Bangladesh Bank Publishes Draft Rules for Digital Payment Operators

Bangladesh Bank has unveiled draft regulations to modernise the country’s digital payment system, aiming to foster fintech innovation and ensure safer transactions.

Bangladesh Bank has released a draft regulation aimed at modernising the country’s rapidly expanding digital payment ecosystem. This initiative opens up new possibilities for fintech innovation while enhancing the security of transactions. The draft Payment System Operator (PSO) Regulations, issued this week by the central bank’s Payment Systems Department, are now open for feedback from banks, fintech companies, and other industry stakeholders before being finalised.

Under the proposed regulations, Payment System Operators (PSOs) will not be permitted to issue e-money and will be required to settle all transactions through licensed commercial banks. Furthermore, applicants must be registered under the Companies Act, 1994, with an application fee set at Tk 50,000 and a licence fee of Tk 5 lakh.

The draft categorises PSOs into five distinct groups: Merchant Acquiring, Payment Switching, ATM/CRM Acquiring, Payment Initiation Service (PIS), and Card Scheme. Minimum capital requirements vary depending on the category. For example, Tk 1 crore is required for Merchant Acquiring, Tk 20 crore for ATM/CRM Acquiring, Tk 10 crore for Switching Services, and Tk 2 crore for Payment Initiation Service (PIS).

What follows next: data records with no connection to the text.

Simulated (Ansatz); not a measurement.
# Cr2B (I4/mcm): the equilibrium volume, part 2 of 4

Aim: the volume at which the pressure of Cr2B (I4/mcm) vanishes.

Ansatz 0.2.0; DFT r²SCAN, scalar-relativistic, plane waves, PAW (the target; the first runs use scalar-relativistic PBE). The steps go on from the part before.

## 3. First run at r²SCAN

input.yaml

The new regulations align with the Payment and Settlement Systems Act, 2024 and aim to bring non-bank payment operators under a comprehensive regulatory framework. This will strengthen oversight, improve risk management, and increase consumer confidence in digital payments.

A key feature of the draft regulations is the introduction of Payment Initiation Service (PIS)—a third-party mobile application that allows users to link multiple bank accounts and digital wallets. This service enables users to make payments with a single click, directly from their bank accounts, without the need for the third-party app to hold or store customer funds. PIS apps will operate with the explicit consent of the customer, ensuring secure and transparent transactions directly through the user’s own bank.

According to Bangladesh Bank officials, the introduction of PIS marks a significant move toward open banking and account-to-account (A2A) payments in Bangladesh, similar to systems already popular in advanced digital economies.

“This innovation will make online shopping, bill payments, and business transactions much simpler and faster,” said a senior official involved in drafting the regulations. “Even banks without their own apps will be able to enable digital transactions through PIS platforms.”

In addition to the core regulations, PSOs will be required to maintain an ongoing capital reserve linked to their average monthly transaction value over the past year. They will also need to implement a comprehensive risk management framework to address liquidity, operational, fraud, and money laundering risks.

Moreover, PSOs will be required to preserve transaction data for a minimum of 12 years, and any major data breach or operational failure must be reported to Bangladesh Bank within 24 to 72 hours.

These new draft regulations signal a significant step towards shaping a more secure and efficient digital payments landscape in Bangladesh, paving the way for greater fintech innovation while ensuring robust consumer protection.